Omaha National Cemetery might be called something entirely different when it opens for internments in 2016.
A meeting Saturday gathered veterans organization leaders from the area to discuss naming suggestions for the national veterans cemetery that will be located at Schram Road and Highway 50 near Springfield.
Glenn Madderom, the National Cemetery Administration’s chief of cemetery development, led the majority of the meeting and offered some examples to help guide the brainstorming session.
“We have a cemetery in Sturgis (S.D.) that is named Black Hills National Cemetery,” Madderom said. “It’s more identifiable with the region than just calling it Sturgis National Cemetery.”
One difficulty in naming the facility is it will serve the veteran population in Lincoln and eastern Iowa as well as the Omaha metropolitan area.
“The name should be inclusive,” Madderom said.
U.S. Veterans Administration facilities must be named for the geographic area in which they are located, unless Congress passes a specific law to the contrary.
VA guidelines require cemetery names to help to identify the location of the cemetery site, have a broad appeal to the veteran population and make a positive impression through their relation to history, region, community or other notable geographic features.
Cemeteries cannot be named for a person, according to the VA guidelines.
A crowd of nearly 45 people attended the meeting, including representatives of the American Legion, the Veterans of Foreign Wars, Disabled American Veterans, AmVets, American Legion Riders, the Military Order of the Purple Heart, Nebraska Department of Veterans Affairs, the 40 & 8, Military Officers Association of America, Vietnam Veterans of America and Douglas and Sarpy County Veterans Service Offices.
Many of the leaders of the veterans groups had already discussed naming suggestions with their members after receiving a letter in December from Rep. Lee Terry about the guidelines.
Suggestions made Saturday included Heartland National Cemetery, Heroes of the Heartland National Cemetery, Eastern Nebraska Western Iowa National Cemetery, Fort Crook National Cemetery, Strategic Air Command National Cemetery, Fort Omaha National Cemetery and Eastern Nebraska Great Plains National Cemetery.

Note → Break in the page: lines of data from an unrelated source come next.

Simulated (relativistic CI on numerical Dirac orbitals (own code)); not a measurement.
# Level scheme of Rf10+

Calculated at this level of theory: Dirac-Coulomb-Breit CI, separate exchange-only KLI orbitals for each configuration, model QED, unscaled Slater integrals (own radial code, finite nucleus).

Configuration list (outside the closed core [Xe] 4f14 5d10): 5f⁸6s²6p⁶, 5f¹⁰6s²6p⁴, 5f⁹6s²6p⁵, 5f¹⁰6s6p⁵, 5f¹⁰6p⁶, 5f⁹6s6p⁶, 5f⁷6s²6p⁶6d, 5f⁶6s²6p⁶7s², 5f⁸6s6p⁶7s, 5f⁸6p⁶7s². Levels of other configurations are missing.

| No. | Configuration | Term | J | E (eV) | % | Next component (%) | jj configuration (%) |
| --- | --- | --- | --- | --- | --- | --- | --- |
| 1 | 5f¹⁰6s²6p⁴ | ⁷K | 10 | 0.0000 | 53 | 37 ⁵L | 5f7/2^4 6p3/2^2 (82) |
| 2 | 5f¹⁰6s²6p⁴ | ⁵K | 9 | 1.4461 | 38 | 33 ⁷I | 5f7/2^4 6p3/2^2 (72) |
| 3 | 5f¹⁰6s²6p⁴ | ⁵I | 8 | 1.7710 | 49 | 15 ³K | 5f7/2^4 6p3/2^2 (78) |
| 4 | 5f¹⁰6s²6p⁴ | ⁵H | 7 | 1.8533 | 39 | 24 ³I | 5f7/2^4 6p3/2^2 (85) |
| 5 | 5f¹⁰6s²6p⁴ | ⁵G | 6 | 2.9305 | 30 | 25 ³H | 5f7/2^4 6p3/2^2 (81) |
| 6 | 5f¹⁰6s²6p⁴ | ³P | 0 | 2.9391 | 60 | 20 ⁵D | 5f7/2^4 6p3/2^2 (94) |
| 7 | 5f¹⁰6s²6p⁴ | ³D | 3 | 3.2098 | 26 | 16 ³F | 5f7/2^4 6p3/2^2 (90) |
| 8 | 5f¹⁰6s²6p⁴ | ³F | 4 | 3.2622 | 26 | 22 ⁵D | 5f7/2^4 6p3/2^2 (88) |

The group leaders will now return to their respective posts to seek input from members on which names they prefer. The groups have 60 days to submit their final suggestions, at which point the VA will conduct a three- or four-month internal evaluation.
VA Secretary Eric Shinseki is ultimately is responsible for selecting a name.
Madderom said the organization hopes to have a name for the cemetery by the fall.
The cemetery itself should begin construction in September 2015 and is currently at the midpoint of master planning. A contract for the design/build portion of the project is expected to be awarded in September of this year, pending approval of the project’s funding in the 2014 national budget.
The first phase of the project will include 35 acres of internment area for the first 10 years of burials, as well as all permanent facilities. The rest of the 230-acre property will be built in 10-year increments over the next 200 years.
“We don’t need to build out all of the acres and maintain them all for decades,” Madderom said. “This cemetery is built for the long term, and we have a long-term master plan. It’s built to last 200 years. We will still have veterans and veterans’ needs then.”
Two committal service shelters will be built to hold funeral services. Graveside services will not be safe initially because internments will begin while the rest of the initial construction is still ongoing at the cemetery.